Separating tags with BigQuery public dataset for stackoverflow

887 Views Asked by At

Google makes available a public dataset for the content of Stackoverflow. We can read about this here. When I login to the GCP Cloud Console and visit the BigQuery page and submit the following query:

select id, tags from `bigquery-public-data.stackoverflow.posts_questions` limit 10

The resulting table that is shown to me shows the tags field as concatenated items.

enter image description here

If I look at the JSON, I seem to see the same:

enter image description here

My supposition was that the tags would be delimited by the '|' character but the data seems to show otherwise. I'm hoping to understand this better. My end goal is to perform queries to find all questions that contain a given tag.

2

There are 2 best solutions below

0
On BEST ANSWER

It was discovered that an error was at play in how the source data from Stackoverflows was being transformed into BigQuery tables. Google created an issue to resolve and eventually posted that it had been fixed. As such, this story/posting was transient and likely will not be replicable nor of value in the future.

1
On

To find all the Stackoverflow questions that contain a given tag name you can employ the SQL operator LIKE. This operator is very useful while looking for a particular pattern within a database field. It is specified after the WHERE statement with the following syntax:

SELECT field1, field2, ...
FROM table
WHERE fieldN LIKE pattern;

The patterns are usually written with the following wildcards that make possible to generate regular-like expressions:

  • The percent symbol "%" looks for any string of zero or more characters.

    Example: SELECT * WHERE fieldN LIKE "%foo%" will return all the entries that contain the string "foo" in the fieldN column.

  • The underscore symbol "_" looks for any single character.
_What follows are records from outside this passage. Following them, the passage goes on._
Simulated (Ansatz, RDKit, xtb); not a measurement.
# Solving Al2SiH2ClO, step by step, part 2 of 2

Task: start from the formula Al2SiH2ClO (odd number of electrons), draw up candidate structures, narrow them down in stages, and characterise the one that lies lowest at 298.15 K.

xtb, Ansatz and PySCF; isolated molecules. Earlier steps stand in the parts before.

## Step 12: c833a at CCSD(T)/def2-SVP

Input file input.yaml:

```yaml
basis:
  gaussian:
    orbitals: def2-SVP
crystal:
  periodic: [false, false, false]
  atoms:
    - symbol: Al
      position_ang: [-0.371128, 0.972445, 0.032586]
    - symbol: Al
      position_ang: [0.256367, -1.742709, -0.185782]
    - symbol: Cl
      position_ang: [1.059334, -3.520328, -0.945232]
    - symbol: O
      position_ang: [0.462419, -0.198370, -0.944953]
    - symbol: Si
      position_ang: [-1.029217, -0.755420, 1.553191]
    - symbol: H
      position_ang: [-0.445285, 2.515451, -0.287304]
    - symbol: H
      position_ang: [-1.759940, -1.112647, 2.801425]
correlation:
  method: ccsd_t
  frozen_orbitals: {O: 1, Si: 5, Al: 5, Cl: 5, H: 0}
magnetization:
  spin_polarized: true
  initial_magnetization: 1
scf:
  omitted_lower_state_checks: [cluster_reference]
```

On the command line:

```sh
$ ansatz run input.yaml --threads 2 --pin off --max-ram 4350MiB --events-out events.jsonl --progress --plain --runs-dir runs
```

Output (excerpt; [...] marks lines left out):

    Example: SELECT * WHERE fieldN LIKE "A_" will return all the entries that start with the character "A".

In order to find all the Stackoverflow questions that contain a given tag TAGNAME, you can employ the pattern "%TAGNAME%". In this example, the query will return all the entries where the tag field contains the word "javascript":

SELECT 
  *
FROM 
  `bigquery-public-data.stackoverflow.posts_questions` 
WHERE 
  tags LIKE "%javascript%"